Tommy and servicemen silhouettes in Cliffsend to mark 80th anniversary of D-Day

Soldier, sailor and airman saluting the Tommy in Bakers Field Photo Michael Grantham

Seven Tommy silhouettes, plus three additional pieces showing a soldier, sailor and airman saluting, have been installed around Cliffsend to mark the 80th anniversary of World War Two’s D Day operation on June 6, 1944.

The Normandy landings, referred to as Operation Overlord and Neptune (for the planned amphibious attack), but collectively known as D-Day was meticulously planned and involved allies from all over the world, including sailors, soldiers, and airmen from the USA, Canada, Australia, Belgium, Czechoslovakia, France, Greece, the Netherlands, New Zealand, Norway, Poland and others.

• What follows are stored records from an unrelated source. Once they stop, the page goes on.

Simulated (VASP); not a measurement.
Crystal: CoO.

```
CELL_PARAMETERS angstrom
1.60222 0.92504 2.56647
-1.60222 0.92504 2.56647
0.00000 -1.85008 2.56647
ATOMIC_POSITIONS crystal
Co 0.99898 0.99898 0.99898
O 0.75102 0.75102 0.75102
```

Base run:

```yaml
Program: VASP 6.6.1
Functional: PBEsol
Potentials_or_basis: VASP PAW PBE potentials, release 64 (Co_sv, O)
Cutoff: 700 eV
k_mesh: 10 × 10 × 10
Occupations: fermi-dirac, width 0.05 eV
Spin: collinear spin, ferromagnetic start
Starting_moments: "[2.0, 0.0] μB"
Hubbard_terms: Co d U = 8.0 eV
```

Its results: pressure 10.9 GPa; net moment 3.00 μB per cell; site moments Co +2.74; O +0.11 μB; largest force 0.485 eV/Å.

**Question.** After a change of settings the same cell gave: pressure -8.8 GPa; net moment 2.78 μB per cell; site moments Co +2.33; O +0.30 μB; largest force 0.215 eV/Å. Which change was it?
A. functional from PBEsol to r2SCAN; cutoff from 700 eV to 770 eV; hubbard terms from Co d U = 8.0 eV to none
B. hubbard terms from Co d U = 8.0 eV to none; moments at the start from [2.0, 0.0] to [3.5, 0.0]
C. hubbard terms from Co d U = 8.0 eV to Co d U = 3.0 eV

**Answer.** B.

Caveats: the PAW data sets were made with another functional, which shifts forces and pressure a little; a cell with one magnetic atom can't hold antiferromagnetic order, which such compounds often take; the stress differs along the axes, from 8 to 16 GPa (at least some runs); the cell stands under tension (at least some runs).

The invasion is now described as a turning point in the war and often credited for shortening the war by several years.

The Allies used over 5,000 ships and landing craft to land more than 150,000 troops on five beaches in Normandy.

Men of the British 22nd Independent Parachute Company, 6th Airborne Division being briefed for the invasion, 4–5 June 1944 Image Malindine, E G (Capt), War Office official photographer

The landings began the liberation of German-occupied France from Nazi control and laid the foundations of the Allied victory on the Western Front.

To mark the anniversary there will be beacon lightings at 9.15pm on June 6 across the UK, Channel Islands, Isle of Man, UK Overseas Territories and on the five beaches in Normandy, France, in celebration of the ‘light of peace that emerged from the darkness of war’

National Fish and Chip Day, is also moving from its traditional Friday slot to Thursday 6th June, in support of the D-Day 80th celebrations.

Photo Michael Grantham

In Cliffsend the anniversary has been honoured with the Tommies installations that were created by resident and parish councillor Beryl Harrison.

The 84-year-old used her own pattern for the Tommies which were cut from plywood ready for her to paint. Just last week she created a new pattern which she then adapted so she could make the soldier, sailor and airman saluting a Tommy. These can be seen in Bakers Field.

Photo Michael Grantham

The other Tommies are on Sandwich Road, Canterbury Road west, the gates by the village hall and by the cross at Cottington Road.

Beryl, who has previously installed displays to mark VE and VJ Days as well as Remembrance each year, said: “ I started them a few weeks ago and had to get the ply – some of which was paid for by the parish council-. I drew them out and my carpenter friend cut them for me and then I painted them.

Photo Michael Grantham

“Last week I decided to do three more and made the pattern for them by putting a pair of trousers on the table and then a jumper, folding the arms in, then doing the outlines, adapting each to make the soldier, sailor and airman.”

Photo Michael Grantham

The village will also mark the occasion with a fish and chip supper which some 60people, including a 101 year old and a lady who will be marking her 80th birthday.

The event will be in the village hall, with the lunch served in wrapping paper with tea or coffee. This event is free for those residents who are 80 or over by 6th June 2024.

Photo Michael Grantham

Any spare places are being offered to residents of the village and for those younger than 80 there will be a nominal charge.

Fish and chips will be the only dish on the menu, as the significance of this is that fish and chips was the one food that was not rationed throughout the war years.

D Day 80th anniversary commemorations in Thanet

4 Comments

  1. Congratulations to Cliffsend Cllr. Beryl Harrison for organising the wonderful silhouettes and the fish and chips meal with very little help if any from her fellow Councillors.

  2. Just recently I had a flashback to 1988, when my father died. His regiment landed in Normandy on D – Day plus 2 ie: the 8th June, by which time the Germans had woken up! The Adjutant noted in the Regimental war diary “Landing went better than expected, only lost 12 men”. When I was sorting out my fathers papers after his death, I found a folded up copy of a map of Normandy, and when I opened it up sand fell out! Suddenly I had a feeling of great fear, and anxiety, so I threw the map away!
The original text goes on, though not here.